I have created the vcf file from fastq file using recent GATK pipeline (https://www.broadinstitute.org/gatk/guide/presentations?id=4765)
After I finished the varaint discovery procedure(inclduing thevariant recalibration), I can get the vcf file which are ready to annotate using other tools such as snpEff.. etc..
==================================================
but the question is this.
Our miSeq machine provided by Illumina provided built-in program to make vcf file from fastq file automatically.
(In this case, I don't need to run GATK by myself. the machine build-in program will do everything.. I checked that they also use GATK pipeline.)
However, my vcf file ( I created by myself with GATK pipeline) and the automatically generated vcf file by illumina machine is very different at the perspective of number of variants.
I know that the different program report different variant calls. However, the automatically generated vcf file generated by illumina machine has about 9300 variants called. However, my vcf file (I generated using GATK) has 55000 variants, which are huge.

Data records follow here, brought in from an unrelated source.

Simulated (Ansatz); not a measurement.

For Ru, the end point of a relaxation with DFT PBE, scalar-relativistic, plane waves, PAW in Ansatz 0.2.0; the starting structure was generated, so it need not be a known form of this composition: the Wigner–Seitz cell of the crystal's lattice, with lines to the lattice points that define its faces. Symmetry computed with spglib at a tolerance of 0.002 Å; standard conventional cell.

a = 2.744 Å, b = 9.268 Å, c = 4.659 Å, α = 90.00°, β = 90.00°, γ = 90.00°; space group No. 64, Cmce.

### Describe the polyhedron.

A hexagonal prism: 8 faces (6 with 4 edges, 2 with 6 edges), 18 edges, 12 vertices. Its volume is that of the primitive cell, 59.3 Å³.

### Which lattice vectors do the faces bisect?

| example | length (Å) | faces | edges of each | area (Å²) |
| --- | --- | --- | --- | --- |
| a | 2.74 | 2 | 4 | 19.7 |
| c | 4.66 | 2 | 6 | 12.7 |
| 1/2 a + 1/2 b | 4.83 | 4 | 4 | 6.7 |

I know I need to filter out some variants based on several criteria such as read depth, quality score etc. But, I think at the very beginning, the number of callled variants should be comparable.. Do I miss something?
Could you please someone help me with this?
Thanks
Going from fastq to vcf is a long way. At first you have to align reads against the reference (and aligners can already introduce differences). Then SNP calling can be done using different parameters and this might also affect results.
I suggest you look for some tutorial on SNP calling using GATK and some using the miseq builtin tools.